Today is the anniversary of the 1791 ratification of our Bill of Rights, the first 10 Amendments to our Constitution. Patriot Post Staff · Dec. 15, 2017
Today, Dec. 15, is the anniversary of the 1791 ratification of our Bill of Rights, the first 10 Amendments to our Constitution, and the Rule of Law it enshrines.
The Bill of Rights was inspired by three remarkable documents: John Locke’s 1689 thesis, “Two Treatises of Government,” regarding the protection of “property” (in the Latin context, proprius, or one’s own “life, liberty and estate”); the Virginia Declaration of Rights authored by George Mason in 1776 as part of that state’s Constitution; and, of course, our Declaration of Independence authored by Thomas Jefferson.
Read in context, the Bill of Rights is both an affirmation of innate “unalienable rights” of man, and a clear proscription upon any central government infringement of those rights. As oft trampled and abused as the Bill of Rights is by those who’ve sworn an oath “to Support and Defend” our Constitution, most notably “judicial supremacists,” or the “despotic branch” as Jefferson called the judiciary, Patriots must remain ever vigilant in order to sustain our rights.
Do you know the reason a Bill of Rights was not a part of the original Constitution? Because the members of the Constitutional Convention argued such powers were not delegated to the federal government, so they had no authority to pass laws regarding freedom of speech, freedom of the press, and so forth. Seems amusing to reflect on their reasoning now, given that these days the Feds can do pretty much whatever they can get away with, but such were the times and such were the high standards of the Founders.

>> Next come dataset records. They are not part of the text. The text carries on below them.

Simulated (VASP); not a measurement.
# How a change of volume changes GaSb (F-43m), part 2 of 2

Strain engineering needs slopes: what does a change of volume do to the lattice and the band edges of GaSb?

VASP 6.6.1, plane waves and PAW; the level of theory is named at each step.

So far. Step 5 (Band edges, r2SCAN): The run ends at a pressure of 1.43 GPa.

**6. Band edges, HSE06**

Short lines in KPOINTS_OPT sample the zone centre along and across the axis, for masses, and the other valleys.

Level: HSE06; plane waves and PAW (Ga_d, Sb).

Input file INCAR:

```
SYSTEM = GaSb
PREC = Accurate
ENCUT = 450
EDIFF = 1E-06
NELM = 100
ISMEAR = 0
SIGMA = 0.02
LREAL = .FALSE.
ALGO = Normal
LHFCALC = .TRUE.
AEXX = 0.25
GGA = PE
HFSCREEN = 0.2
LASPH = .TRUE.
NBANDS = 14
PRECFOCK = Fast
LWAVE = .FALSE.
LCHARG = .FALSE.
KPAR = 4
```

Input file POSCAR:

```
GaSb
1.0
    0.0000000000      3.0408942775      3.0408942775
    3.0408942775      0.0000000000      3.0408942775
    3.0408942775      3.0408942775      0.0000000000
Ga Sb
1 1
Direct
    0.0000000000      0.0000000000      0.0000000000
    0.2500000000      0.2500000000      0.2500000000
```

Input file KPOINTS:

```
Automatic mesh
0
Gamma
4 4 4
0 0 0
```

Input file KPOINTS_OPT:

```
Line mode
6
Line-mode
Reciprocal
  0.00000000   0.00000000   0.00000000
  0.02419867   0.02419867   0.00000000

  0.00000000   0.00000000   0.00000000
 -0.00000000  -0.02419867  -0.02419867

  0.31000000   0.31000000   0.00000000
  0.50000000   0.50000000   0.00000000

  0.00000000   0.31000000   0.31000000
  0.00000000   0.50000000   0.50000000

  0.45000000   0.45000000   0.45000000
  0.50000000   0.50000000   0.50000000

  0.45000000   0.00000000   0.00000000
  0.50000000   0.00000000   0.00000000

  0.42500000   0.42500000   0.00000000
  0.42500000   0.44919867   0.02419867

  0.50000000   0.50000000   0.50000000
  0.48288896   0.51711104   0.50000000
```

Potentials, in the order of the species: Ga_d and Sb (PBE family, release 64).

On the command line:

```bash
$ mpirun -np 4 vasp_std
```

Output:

Several states demanded a Bill of Rights be added before they would vote for ratification and so it came to pass. This is one of the proudest moments in our history as it is the first time to my knowledge a government had imposed limitations upon itself as to what it could and could not do. Other countries, like the Soviet Union, had similar laws, but they were only on paper, and not practiced in reality. Even Britain has so such provisions and Parliament has power to restrict anything it so chooses.
In this age when even the most fundamental rights are under assault by the Left, we can still remain inordinately proud of what we (once?) stood for and the model for governmental restraint we created.